#!/usr/bin/env python3
"""
Comprehensive C4 dataset download and verification script.
This script will properly download and cache C4 dataset files.
"""

import os
import sys
import time
from pathlib import Path
from datasets import load_dataset, Dataset
from datasets.utils.file_utils import cached_path

def setup_environment():
    """Set up environment variables for better HuggingFace handling."""
    os.environ["HF_HUB_DOWNLOAD_TIMEOUT"] = "1200"  # 20 minutes
    os.environ["REQUESTS_TIMEOUT"] = "1200"
    os.environ["HF_DATASETS_CACHE"] = "/data"
    os.environ["HF_HOME"] = "/data"
    os.environ["HF_DATASETS_OFFLINE"] = "0"
    os.environ["TRANSFORMERS_OFFLINE"] = "0"
    
    # Create cache directory if it doesn't exist
    cache_dir = Path("/data")
    cache_dir.mkdir(parents=True, exist_ok=True)
    print(f"✅ Cache directory: {cache_dir}")

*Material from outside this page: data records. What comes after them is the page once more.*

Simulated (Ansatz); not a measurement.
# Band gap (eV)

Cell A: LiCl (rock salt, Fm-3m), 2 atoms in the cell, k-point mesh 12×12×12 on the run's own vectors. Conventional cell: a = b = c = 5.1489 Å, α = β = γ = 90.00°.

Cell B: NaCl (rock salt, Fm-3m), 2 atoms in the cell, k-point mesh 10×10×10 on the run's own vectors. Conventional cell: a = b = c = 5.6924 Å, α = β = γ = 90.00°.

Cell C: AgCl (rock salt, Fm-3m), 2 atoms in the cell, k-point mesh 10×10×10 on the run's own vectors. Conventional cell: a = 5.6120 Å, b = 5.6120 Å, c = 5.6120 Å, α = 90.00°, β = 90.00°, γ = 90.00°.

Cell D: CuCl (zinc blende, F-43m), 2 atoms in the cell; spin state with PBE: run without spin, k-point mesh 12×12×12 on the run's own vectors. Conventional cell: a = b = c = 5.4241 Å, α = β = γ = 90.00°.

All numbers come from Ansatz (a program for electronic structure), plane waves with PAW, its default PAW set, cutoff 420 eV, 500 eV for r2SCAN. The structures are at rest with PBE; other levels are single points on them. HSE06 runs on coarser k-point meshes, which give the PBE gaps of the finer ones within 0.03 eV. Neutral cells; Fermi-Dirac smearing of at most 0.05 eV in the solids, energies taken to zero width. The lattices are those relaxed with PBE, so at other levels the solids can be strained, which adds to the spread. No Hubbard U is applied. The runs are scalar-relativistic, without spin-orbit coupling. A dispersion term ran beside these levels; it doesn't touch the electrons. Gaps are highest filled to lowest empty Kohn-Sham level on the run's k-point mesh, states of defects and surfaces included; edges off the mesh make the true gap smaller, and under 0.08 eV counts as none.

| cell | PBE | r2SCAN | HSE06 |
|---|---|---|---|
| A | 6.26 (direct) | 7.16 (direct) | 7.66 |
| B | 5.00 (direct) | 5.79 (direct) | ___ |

def download_c4_non_streaming(max_retries=3):
    """Download C4 dataset in non-streaming mode to force caching."""
    setup_environment()
    
    for attempt in range(max_retries):
        try:
            print(f"🔄 Attempt {attempt + 1}/{max_retries}: Downloading C4 dataset (non-streaming)...")
            
            # Try to download a small subset first to test connectivity
            dataset = load_dataset(
                "allenai/c4", 
                name="en", 
                split="train[:1%]",  # Download only 1% for testing
                trust_remote_code=True,
                cache_dir="/data"
            )
            
            print(f"✅ Successfully downloaded subset! Size: {len(dataset)} samples")
            
            # Test data access
            sample = dataset[0]
            print(f"✅ Sample text length: {len(sample['text'])}")
            
            return True
            
        except Exception as e:
            print(f"❌ Attempt {attempt + 1} failed: {e}")
            if attempt < max_retries - 1:
                wait_time = (attempt + 1) * 30
                print(f"⏳ Waiting {wait_time} seconds before retry...")
                time.sleep(wait_time)
            else:
                print("❌ All non-streaming download attempts failed!")
                return False
    
    return False

def verify_streaming_dataset():
    """Verify that streaming dataset works."""
    setup_environment()
    
    try:
        print("🔄 Testing streaming dataset access...")
        
        # Test streaming dataset - this is what torchtitan actually uses
        dataset = load_dataset(
            "allenai/c4", 
            name="en", 
            split="train", 
            streaming=True,
            trust_remote_code=True
        )
        
        print("✅ Streaming dataset loaded successfully")
        
        # Test iteration
        iterator = iter(dataset)
        for i in range(5):  # Test first 5 samples
            sample = next(iterator)
            print(f"  Sample {i+1}: text length = {len(sample['text'])}")
        
        print("✅ Streaming dataset verification successful!")
        return True
        
    except Exception as e:
        print(f"❌ Streaming dataset verification failed: {e}")
        return False

def test_offline_mode():
    """Test if dataset works in offline mode."""
    print("🔄 Testing offline mode...")
    
    # Temporarily set offline mode
    os.environ["HF_DATASETS_OFFLINE"] = "1"
    os.environ["TRANSFORMERS_OFFLINE"] = "1"
    
    try:
        dataset = load_dataset(
            "allenai/c4", 
            name="en", 
            split="train", 
            streaming=True,
            trust_remote_code=True
        )
        
        iterator = iter(dataset)
        sample = next(iterator)
        print("✅ Offline mode works! Dataset is properly cached.")
        return True
        
    except Exception as e:
        print(f"❌ Offline mode failed: {e}")
        print("   This means the dataset files are not properly cached.")
        return False
    
    finally:
        # Reset to online mode
        os.environ["HF_DATASETS_OFFLINE"] = "0"
        os.environ["TRANSFORMERS_OFFLINE"] = "0"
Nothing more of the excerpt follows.